Mineral Industries, Inc. v. George

J. Robert Lynch, J.

Bernard Durkin, a key employee of the plaintiff, was injured while driving the plaintiff’s car. It collided with a vehicle driven by the defendant George and *765owned by the defendant William’s Tree Surgeons, Inc. The latter moves to dismiss the complaint for failure to state a cause of action. The motion poses two questions — when a third party has negligently injured an employee, may the employer recover from the third party wages voluntarily paid the employee to induce his return to work upon his recovery; may the employer also recover its damage resulting from the lost services of its employee.

There can be no recovery for a voluntary wage payment because such does not give rise to subrogation, either in contract or in equity. (Employers’ Liab. Assur. Corp. v. Daley, 271 App. Div. 662, affd. 297 N. Y. 745; City of New York v. Barbato, 5 N. Y. S. 2d 125; see, also, Ann. 70 ALR 2d 475.)

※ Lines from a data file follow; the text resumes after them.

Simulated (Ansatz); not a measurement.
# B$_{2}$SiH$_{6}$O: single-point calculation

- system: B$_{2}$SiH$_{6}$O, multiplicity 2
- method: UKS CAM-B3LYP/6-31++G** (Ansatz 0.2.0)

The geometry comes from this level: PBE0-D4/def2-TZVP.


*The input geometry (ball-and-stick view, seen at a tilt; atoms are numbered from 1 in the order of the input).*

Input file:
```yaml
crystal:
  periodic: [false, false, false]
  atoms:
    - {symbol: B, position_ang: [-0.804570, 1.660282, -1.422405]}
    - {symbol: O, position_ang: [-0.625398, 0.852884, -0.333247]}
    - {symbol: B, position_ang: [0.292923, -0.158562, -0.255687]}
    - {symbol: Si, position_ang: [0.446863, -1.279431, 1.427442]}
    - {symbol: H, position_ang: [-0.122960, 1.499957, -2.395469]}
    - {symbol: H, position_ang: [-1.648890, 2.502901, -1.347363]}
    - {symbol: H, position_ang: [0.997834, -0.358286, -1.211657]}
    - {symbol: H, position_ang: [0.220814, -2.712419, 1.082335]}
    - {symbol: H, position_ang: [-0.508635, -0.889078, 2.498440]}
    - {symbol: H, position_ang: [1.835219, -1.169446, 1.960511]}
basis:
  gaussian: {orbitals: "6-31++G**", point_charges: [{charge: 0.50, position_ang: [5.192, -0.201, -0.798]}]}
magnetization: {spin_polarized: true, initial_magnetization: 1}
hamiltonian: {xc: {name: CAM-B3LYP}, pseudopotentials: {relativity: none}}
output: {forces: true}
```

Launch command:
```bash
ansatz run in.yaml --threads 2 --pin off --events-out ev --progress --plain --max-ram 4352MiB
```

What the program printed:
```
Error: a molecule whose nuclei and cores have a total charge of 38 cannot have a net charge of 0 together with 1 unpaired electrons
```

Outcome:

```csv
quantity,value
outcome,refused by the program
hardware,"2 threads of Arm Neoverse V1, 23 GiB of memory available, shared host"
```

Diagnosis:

From at least the year 1612, it has been recognized that under certain circumstances a master could recover from a third party tortiously injuring his servant (Marys’s Case. [1612] 9 Coke 111b, 77 Eng. Beprint 895). “The action was apparently originally based upon status, as in the closely related situations where a parent sues for injury to a child or a husband for injury to his wife, the servant at that time ordinarily being a member of the master’s household and regarded as occupying a quasi-familial relationship with him” (Employer’s right of action against third person tortiously killing or injuring employee, Ann. 57 ALR 2d 802, 803).

Where the person wronged was an employee as distinct from being a quasi-familial servant was the problem squarely met by Woodward v. Washburn (3 Denio 369 [1846]). There, a clerk in the plaintiff’s store was, during store hours, tortiously locked in a bank by the defendant, a teller in the bank. The plaintiff sued for loss of his services. The court, in sustaining judgment for the plaintiff, stated (p. 374): “ It is enough that the relation of master and servant exists between the plaintiff and the person who is disabled or prevented from performing the service he has contracted to perform, by the tortious act of the defendant. It is not necessary, to sustain such action, to show that the person whose service has been lost by the plaintiff was either his apprentice or child. The reason and foundation upon which this doctrine is built seems to be, the property that every man has in the service of those whom he has employed, acquired by the contract of hiring, and purchased by giving them wages ”.

We .have found no further holdings in New York on the rule in the Woodward case since its pronouncement. Other jurisdictions have permitted such causes of action (Damour Prods. Corp. v. Baruch Corp., 135 Cal. App. 351; Ames v. Union Ry. *766Co., 117 Mass. 541; Jones v. Waterman S.S. Corp., 155 F. 2d 992). As dictum, New York cases have assumed the continued existence of the rule (Bartley v. Richtmyer, 4 N. Y. 38; Lawyer v. Fritcher, 130 N. Y. 239; Tidd v. Skinner, 225 N. Y. 422), although the latest dictum questions it (Employers’ Liab. Assur. Corp. v. Daley, supra). Close analysis suggests that the dearth of cases in point is attributable to the difficulty of establishing other than nominal damages. Be that as it may, because Woodward has not been overruled we deem it necessary to follow it.

That portion of the complaint alleging damage for wages voluntarily paid the employee is stricken and the motion to dismiss the complaint as so amended is denied.